What do homes need to know to take advantage of solar-plus-storage? CSIRO study

A new report by the CSIRO has flagged the importance of engaging consumers in the transformation of Australia’s electricity market – a shift to distributed energy that is largely being wrought by the unstoppable uptake of solar and storage.

The global shift to decentralised and renewables heavy energy systems is likely to see a big change in the way tariffs are structured – hopefully for the better, rather than the worse – but it may just mean another level of complexity for consumers in what is already a thoroughly opaque market.

According to the CSIRO, “meaningful demand-side participation” – which is code for using solar and storage to help manage the grid, such as surges in peak demand – by consumers will be critical to optimising Australia’s future decentralised, distributed electricity systems and stabilising costs.

But as this same report also notes, inspiring millions of electricity consumers to “make a substantial and enduring mass shift in electricity usage that flattens peak demand” will be no easy task.

And when the key to effecting this mass shift – according to most industry stakeholders – is to get customers to actively uptake cost-reflective or time-of-use energy pricing, and to make the most of it using solar and storage – the task starts to look nigh on impossible.

In its survey-based study, Australian Consumers’ Likely Response to Cost-Reflective Electricity Pricing (PDF), published on Wednesday, the CSIRO found that “consistent with well-known biases against complexity, novelty and risk …Australian consumers generally prefer flat rate tariffs to all forms of cost-reflective pricing.”

Time of use - CSIRO

“Taking into account those who will never even respond to such a tariff offer, our calculations suggest that the initial voluntary uptake of cost-reflective pricing is unlikely to exceed 5-10% of households,” the report finds.

The reason for this, it says, turns out to be pretty simple: consumers have an aversion to making any kind of choice, or to giving up the status quo – a problem, says the report, which is only magnified as the decision-making environment grows more complex.

And of, course, this consumer inertia is pretty convenient for the utilities. As long as consumers seem unmotivated to change their energy habits, the pressure is off to change the way energy is delivered.

While 1.2 million Australian households have cared enough about rising energy costs – and perhaps the source of their electricity – to install rooftop solar, the CSIRO report suggests that is where energy saving begins and ends, for many.

The survey found that homeowners were more likely to invest in once-off energy efficiency measures and expensive home improvements to save energy – including solar installations – than to change their consumption habits.

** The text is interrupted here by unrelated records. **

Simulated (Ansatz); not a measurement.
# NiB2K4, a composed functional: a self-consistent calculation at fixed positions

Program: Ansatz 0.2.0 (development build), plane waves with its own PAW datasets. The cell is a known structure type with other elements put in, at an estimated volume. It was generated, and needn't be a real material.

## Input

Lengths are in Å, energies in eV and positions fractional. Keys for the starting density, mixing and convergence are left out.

Some of homeowners said they happy just to “keep the current way as we are going solar soon and hopefully get off the grid altogether” – in which case the issue of electricity pricing, cost-reflective or otherwise, was moot.

So what is the answer?

“A substantial and enduring mass shift in electricity usage that flattens peak demand seems to require not just isolated tariff reform, but rather tariff reform accompanied by systemic technological changes, especially around automation of usage,” the report says.

“We conclude that in all policy making around cost-reflective pricing it will be absolutely critical to distinguish what might promote uptake as opposed to effective usage of cost-reflective pricing, and to recognise that anything that induces the former without also facilitating the latter might entail considerable political, economic and social risks.”